How a beauty queen became a powerful voice in the fight against racism

Earlier this year, 20-year-old Ariana Miyamoto became the first biracial woman to win Miss Universe Japan. It was a significant and exciting win; but it was quickly met with an onslaught of criticism over the fact that Miyamoto is mixed-race. Because she is half African-American, many critics claimed Miyamoto was “not Japanese enough” to represent the country at the Miss Universe pageant next January; or, much worse, could not be considered Japanese at all because of her background. The response was disappointing and disheartening, to say the least — but now, Miyamoto is challenging those notions in the best possible way.

“If there hadn’t been this kind of criticism, there would be no point in me competing,” she said in an interview with Bloomberg. “I don’t want to ignore it. I want to change those people’s attitudes.”

Using her Miss Universe Japan win as a platform, Miyamoto hopes to travel across the country (and beyond) to help shift how people perceive race and ethnicity, using herself as an example. While Miyamoto is “hafu” (the Japanese word for “half,” often used to describe those of mixed-heritage), she was born and raised in Japan, speaks the language, and holds a 5th degree mastery of Japanese calligraphy. But, most importantly, Miyamoto identifies as being Japanese: she shouldn’t have to “prove” she is worthy of who she is.

“If people say they are Japanese, that’s enough to make them Japanese in my opinion,” she continued. “It’s not a question of what they look like, it’s what’s in their hearts.”

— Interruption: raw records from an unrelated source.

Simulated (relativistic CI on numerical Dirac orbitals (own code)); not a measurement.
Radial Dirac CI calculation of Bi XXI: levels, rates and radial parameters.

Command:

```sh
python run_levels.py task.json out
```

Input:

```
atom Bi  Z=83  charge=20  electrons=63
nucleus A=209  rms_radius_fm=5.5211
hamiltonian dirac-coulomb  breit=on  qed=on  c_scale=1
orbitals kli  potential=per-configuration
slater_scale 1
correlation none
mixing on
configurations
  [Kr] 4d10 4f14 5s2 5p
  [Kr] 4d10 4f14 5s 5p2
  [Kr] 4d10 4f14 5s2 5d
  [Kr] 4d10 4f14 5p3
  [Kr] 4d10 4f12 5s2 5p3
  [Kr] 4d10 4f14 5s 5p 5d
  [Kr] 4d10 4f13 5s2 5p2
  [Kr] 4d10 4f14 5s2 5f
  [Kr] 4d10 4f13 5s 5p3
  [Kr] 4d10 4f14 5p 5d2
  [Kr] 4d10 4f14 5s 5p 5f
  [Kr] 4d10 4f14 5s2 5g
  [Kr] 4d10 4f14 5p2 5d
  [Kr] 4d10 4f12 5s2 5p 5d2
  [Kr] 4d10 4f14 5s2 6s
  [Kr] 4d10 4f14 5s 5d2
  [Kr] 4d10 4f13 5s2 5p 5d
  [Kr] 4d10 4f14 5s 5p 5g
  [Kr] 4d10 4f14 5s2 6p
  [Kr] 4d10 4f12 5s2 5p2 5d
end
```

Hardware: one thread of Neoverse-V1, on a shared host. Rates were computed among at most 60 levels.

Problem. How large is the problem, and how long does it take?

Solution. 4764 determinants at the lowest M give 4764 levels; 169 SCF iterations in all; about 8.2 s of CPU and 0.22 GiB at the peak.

This isn’t the first time that Miyamoto has expressed that sentiment. A couple months ago, she told the Japanese press that “while she doesn’t ‘look Japanese’ on the outside, on the inside, there are many Japanese things about her.”

As a mixed-race person myself, I can completely attest to feeling like you aren’t allowed “ownership” of your identity. My racial ambiguity is often the first thing that people bring up when meeting me, and it’s worth noting why that’s the case — because it’s closely tied to why people were so upset by Miyamoto’s win.

Identities are often much more complex than what fraction we are of certain races or ethnicities, and experiences with identity are never very singular. To imply that someone who is mixed-race is somehow diluted or “lesser than” is to perpetuate racism and a very limited scope of what it means to be any kind of human.

In the interview, Miyamoto discusses how she’s been subject to teasing and racial prejudice her entire life; and, in one particularly horrifying incident, she recalls that her classmates even refused to share a swimming pool with her because of her race. To this day, people still assume Miyamoto is a foreigner and will speak to her in English even after she’s begun a conversation in Japanese. While she doesn’t view her pageant win as a sign of significant change in the country’s perception of race, she hopes that it will help to spark a conversation.

“Japan is always saying it’s globalizing, but I feel it hasn’t yet dealt with basics such as racial discrimination,” Miyamoto told Bloomberg.

“I think there will be a lot of mixed-race children born in the future, and we need to create an environment where they can grow up free from prejudice,” she added. “I want to use my involvement in Miss Universe to travel to other countries and talk to people who have experienced the same things I have. I hope to be able to give them courage.”

It seems that Miyamoto’s decision to compete in beauty pageants stems from a desire to both rightfully own her identity and to become a role model for others with similar experiences. To imply that being “fully” one race is the only form of legitimacy is an exhausting idea that is constantly perpetuated, both consciously and not; and I’m glad that Miyamoto is here to help prove just how outdated it is.